How long has it been since the state of Mississippi was relevant in the Southeastern Conference?
Consider: The state's last SEC championship was in 1963, when Ole Miss won it. Man had not yet been to the moon, Mississippi State still hadn't integrated (Ole Miss had been integrated for just a year), and the Big Ten was still relevant.
Half a century has passed, and there's a long conference season still to be played, but for the first time in a long, long time, there's reason to believe.
The SEC West has seven teams, and six of them would probably be a favorite in any other conference in the nation. Those six teams all played each other Saturday, and the two from Mississippi were the biggest winners.
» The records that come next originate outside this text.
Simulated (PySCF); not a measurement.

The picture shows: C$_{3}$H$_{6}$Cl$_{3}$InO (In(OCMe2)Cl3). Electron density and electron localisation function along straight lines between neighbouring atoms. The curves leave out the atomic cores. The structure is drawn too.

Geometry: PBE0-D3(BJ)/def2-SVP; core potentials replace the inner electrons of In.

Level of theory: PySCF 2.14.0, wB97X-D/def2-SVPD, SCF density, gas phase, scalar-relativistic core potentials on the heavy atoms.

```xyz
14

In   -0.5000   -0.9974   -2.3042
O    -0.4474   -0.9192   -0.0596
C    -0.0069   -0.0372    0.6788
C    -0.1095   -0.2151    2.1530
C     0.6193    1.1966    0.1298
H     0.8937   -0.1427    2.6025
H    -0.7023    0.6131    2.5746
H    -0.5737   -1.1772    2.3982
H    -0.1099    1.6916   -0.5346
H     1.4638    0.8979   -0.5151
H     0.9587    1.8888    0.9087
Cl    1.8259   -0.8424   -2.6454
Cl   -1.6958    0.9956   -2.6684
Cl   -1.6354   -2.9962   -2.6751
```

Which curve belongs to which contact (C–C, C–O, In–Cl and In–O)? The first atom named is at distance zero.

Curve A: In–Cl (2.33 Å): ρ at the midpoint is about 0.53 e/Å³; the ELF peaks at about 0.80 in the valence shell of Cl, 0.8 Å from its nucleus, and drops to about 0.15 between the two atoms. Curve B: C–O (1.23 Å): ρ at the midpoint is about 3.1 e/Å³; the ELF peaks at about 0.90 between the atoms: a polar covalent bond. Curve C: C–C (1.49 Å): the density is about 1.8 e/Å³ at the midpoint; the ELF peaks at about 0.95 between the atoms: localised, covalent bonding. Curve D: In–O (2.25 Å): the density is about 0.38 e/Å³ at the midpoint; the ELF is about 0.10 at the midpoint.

Mississippi State, ranked 12th, trounced No. 6 Texas A&M, 48-31, and just may be the conference's best team. Dak Prescott threw for 259 yards and two touchdowns and rushed for 77 yards and three scores. He is making a strong early case for the Heisman Trophy.
This was two weeks removed from Mississippi State's 34-29 manhandling of Louisiana State that was a blowout before the Tigers added two late touchdowns.
Never before had Mississippi State beaten two Associated Press top-10 teams in a season. The Bulldogs just did it in consecutive games. They'll play a third, Auburn, next week.
Ole Miss' win may have been even more impressive. They slugged with Alabama for three quarters before a late touchdown pass and an interception in the end zone won it for the Rebels, 23-17.
Oxford, Miss., has always been a pleasant place to watch a game. The Grove has some of the best tailgating in the SEC.
Amid all that grilling and drinking and partying, a pretty good football team has suddenly appeared. Ole Miss will host Mississippi State in the last game of the regular season, the annual Egg Bowl.
The Egg Bowl is typically a fitting name, since both teams stink. This time, it could determine the SEC West winner.
Thanks largely to the state of Mississippi, the Nos. 2, 3, 4 and 6 teams in the AP top 25 all lost in the same week.
Arizona knocked off No. 2 Oregon on Thursday, and Texas Christian upset No. 4 Oklahoma, 37-33, on Saturday with an interception-return touchdown in the fourth quarter.
When in doubt, blame the refs
A new rivalry is budding in the Big 12, and despite the upset on Saturday, it's not TCU-Oklahoma. No, this one is Iowa State vs. the refs.
After a 37-20 loss to Oklahoma State, Iowa State Athletic Director Jamie Pollard took the unusual step of airing his grievances against Big 12 officiating in the postgame news conference.
"It's hard to watch ESPN, Fox, other announcers not debate, but feel sorry for Iowa State because maybe there'll be another apology for the call," Pollard said.
The Cyclones have been on the wrong side of several controversial calls recently.
As time expired to end the first half Saturday, an Iowa State goal-line stop was overturned despite the lack of any clear camera view showing a touchdown.
Last week, after an Iowa State loss to Kansas State, the Big 12 apologized after a replay official didn't review a close call. The official was also suspended.
And last year, Iowa State recovered a goal-line fumble against Texas but the play was ruled dead, and Texas later scored. The Cyclones lost that game by a point.
Pollard implied that the calls could be retribution for some past incident.
"Coach [Paul] Rhoads and I, a year and a half ago, raised an issue, and we were the lone vote, and ever since that time, we've been on the short end of the stick," Pollard said.
A rather gruesome moment marred the Ole Miss-Alabama game. After catching a pass, Alabama running back Kenyan Drake went down to the turf and immediately grabbed his left leg.
His screams were picked up by television microphones, and his foot was angled back toward his ankle. Coach Nick Saban said the injury was believed to be a broken leg, and Drake's season could be over.
Drake is one Alabama's best receivers, and his is the second major injury of the week. Brigham Young quarterback Taysom Hill broke his left leg during a loss to Utah State on Friday.
Hill was an outside contender for the Heisman, and before the loss BYU had been a dark-horse candidate for the College Football Playoff.
What is it with Stanford and close games? The Cardinal lost a 13-10 nailbiter to USC in the second week of the season. It lost late again on Saturday at Notre Dame.
Stanford took a 14-10 lead with 3 minutes 1 second to play, but with the game on the line on fourth and 11, Notre Dame's Everett Golson drifted out of the pocket and found Ben Koyack in the corner of the end zone for the winning 23-yard touchdown pass with 1:01 left.